2008.01.24 05:23 "[Tiff] TIffcrop might be called tiffextract", by Richard Nolde

Andy,
In truth it ought to be called Tiffmogrify since it rotate, flip,
crop, and extract all in one pass. For bilevel images it can also
invert the bits too. I would have to check the source to be sure, but I
believe that you can have at least 6 separate zones per image. The
number could easily be increased with a recompile. Since it is derived
from tiffcp, it works with images arranged as tiles or scanlines and
it's selection of images within a multipage set is much more flexible
than tiffcrop. I think I did drop the ability to subtract a bias image
from each page when I added the other items. The only area in which I
know it to be deficient is in extracting multiple vertical zones eg -E
left or right instead of top or bottom. The regions are extracted
correctly, but when they are written to the output file, they are
aligned one below the other instead of one beside the other. I know how
to fix this but I haven't had the time. I also want to try some
alternative algorithms for processing non-byte aligned selections from
single bit images to see if they would be any faster. When I get the
time to do this, I will fix the vertical slice problem as well.

My code128 reader uses the zone and rotation features that I wrote for Tiffcrop to find the bar codes, which I print on documents assembled from data in our database (using an enhanced version of gnu barcode that I wrote, also freely available to anyone who is interested), regardless of which orientation the page was loaded in the scanner. I don't actually crop the image, I just calculate the boundaries of the regions of interest and confine my searches to the appropriate portions of the buffer by pointer math. The reader has the ability to take specific actions based on command line arguments for patterns that indicate valid codes to include, exclude, or use as separators. This guides the generations of multiple separate files from the stack of pages in a single pass. We store the processed files in PDF format so I then convert them to PDF after they are indexed in the database. Originally I had hoped to incorporate some of the logic of tiff2pdf into the utility so as to do it in one pass, but a study of Ross Finlayson's code convinced me that it was a bit more than I wanted to do if I needed to support more than G4/G4 compressed TIFFs we use. At some point I might have a go at adding PDF export support to the bar code reader since that only involves bilevel images and I could ignore many of the color related issues.

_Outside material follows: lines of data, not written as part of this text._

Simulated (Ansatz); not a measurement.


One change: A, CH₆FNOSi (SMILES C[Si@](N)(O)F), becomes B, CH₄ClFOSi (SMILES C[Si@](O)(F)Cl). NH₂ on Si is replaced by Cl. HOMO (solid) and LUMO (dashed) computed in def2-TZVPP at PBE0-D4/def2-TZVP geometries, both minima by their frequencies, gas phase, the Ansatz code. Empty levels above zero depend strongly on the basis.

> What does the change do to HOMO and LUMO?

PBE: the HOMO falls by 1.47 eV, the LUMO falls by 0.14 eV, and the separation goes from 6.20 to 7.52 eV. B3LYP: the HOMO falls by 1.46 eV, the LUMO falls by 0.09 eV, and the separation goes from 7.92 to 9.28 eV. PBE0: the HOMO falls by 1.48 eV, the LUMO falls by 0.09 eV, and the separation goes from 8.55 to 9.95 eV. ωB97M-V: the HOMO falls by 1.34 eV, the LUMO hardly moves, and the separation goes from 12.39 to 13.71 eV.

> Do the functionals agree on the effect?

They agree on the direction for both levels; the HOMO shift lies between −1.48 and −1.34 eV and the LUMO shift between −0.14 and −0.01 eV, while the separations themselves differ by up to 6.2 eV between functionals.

If the maintainers are willing to accept a name change, I am open to
suggestions. Tiffcrop, tiffmogr, tiffknife, tiffcarve, tiffhack?

Most high volume copier /scanners create only one strip per image for
G3/G4 compressed images but I read one scanline at a time. For my
application, which involves files of 250 to 300 pages of mixed letter
and legal size, it is OK to read an entire image (page) at once, but if
you had huge images, you might want to read only the scanlines of the
original that you want to process and write as you go. My need is for
quick rotations for scanning the data looking for barcodes so it would
not be efficient to read it multiple times in different orders to get at
different parts of the file. I have to write the entire page out in the
orientation that shows the bar code and text correctly regardless of how
it was loaded into the scanner even if I am only searching through part
of it. Also any rotation by 90 or 270 degrees with G3/G4 data is going
to require the whole image to be in memory to avoid massive thrashing of
the disk as you read a column out of each scanline. In a VERY memory
constrained system, you might read 8 scanlines at a time and write out
to a full sized buffer for 90/270 rotations, but I'm not that compulsive
and the chances of getting it wrong are too great.

Richard

Andy Cave wrote:
> Hi Richard,
>

Thanks for the detailed reply - is interesting to read - I didn't know that tiffcrop could do all that. You should call it tiffextract really, not tiffcrop.

BTW you can do random seeks in files with G3/G4 compressed data, but only to band boundaries. We do this in our FirstPROOF software. I can't remember without looking if this is with the scanline interface or not though.

FYI I recently added a barcode reader to FirstPROOF (we support reading & checking of EAN/UPC-A barcodes - at any zoom size (but clearly you need a 'space' between the 'bars') - including calculating the BWR factor and size). It was really fun investigating the subject of barcodes and implementing a reader, never having looked at them before.